The reality often is not as bad as we make it out to be. Possibly there are some repercussions or difficult questions to answer, but continuing to beat yourself up about what you should or could have done doesn’t help anyone. This is the time when you really have to be strong and just face the facts. You have to admit if you made a mistake, move forward and apologize when appropriate. Admitting a mistake can be easier if you spend a little time figuring out why it happened, how it can be prevented in future and what actions can be taken to correct it. You should not focus on coming up with excuses or blaming others. Stick to the facts and be honest. Find your allies in the situation because often it will involve more than one person and if you work together and present a solution and action plan you may come through looking great as you show that you can face challenges and not be paralyzed by fear, but rather step up, and move on.
Once you have your plan in place and know the details, it is time to face the situation or person. You will often find that the person you have to face, such as your boss or your spouse is much more forgiving than or not nearly as worried about it as you thought they’d be.

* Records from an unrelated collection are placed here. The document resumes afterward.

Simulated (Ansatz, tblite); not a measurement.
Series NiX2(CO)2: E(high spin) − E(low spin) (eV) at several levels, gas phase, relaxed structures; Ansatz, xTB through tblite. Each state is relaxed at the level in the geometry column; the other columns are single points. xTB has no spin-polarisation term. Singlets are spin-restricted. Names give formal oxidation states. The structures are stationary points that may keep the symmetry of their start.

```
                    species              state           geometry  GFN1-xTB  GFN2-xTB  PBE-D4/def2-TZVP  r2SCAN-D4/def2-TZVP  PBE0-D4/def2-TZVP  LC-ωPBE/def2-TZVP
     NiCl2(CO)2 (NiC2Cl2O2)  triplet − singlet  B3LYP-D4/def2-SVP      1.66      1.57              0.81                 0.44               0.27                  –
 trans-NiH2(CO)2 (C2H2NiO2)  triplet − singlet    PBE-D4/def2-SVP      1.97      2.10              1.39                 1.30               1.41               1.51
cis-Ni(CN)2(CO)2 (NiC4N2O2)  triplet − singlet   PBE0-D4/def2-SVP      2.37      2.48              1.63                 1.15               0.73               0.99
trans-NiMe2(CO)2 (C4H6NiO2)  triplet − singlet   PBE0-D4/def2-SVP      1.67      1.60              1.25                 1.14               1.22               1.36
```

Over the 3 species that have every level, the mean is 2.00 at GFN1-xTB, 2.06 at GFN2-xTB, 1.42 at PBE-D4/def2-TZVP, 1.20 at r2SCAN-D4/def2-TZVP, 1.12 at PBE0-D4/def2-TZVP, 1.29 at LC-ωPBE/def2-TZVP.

In a previous job, I remember making a mistake and because of the safety nature of my job, mistakes could have major consequences. I found the mistake, figured out how to correct it and what needed to be done. Then I held my breath, walked into the boss’s office and told him what happened. I had spent the last hour stressed and my boss wasn’t worried. I had corrected the situation and had an action plan for the other things that needed to be done. That was it. Finished and done. Don’t let yourself stew about the outcome. Talk to the people involved, apologize if appropriate and move on. You can’t change the past so focus on what you can do now and in future to prevent a reoccurrence.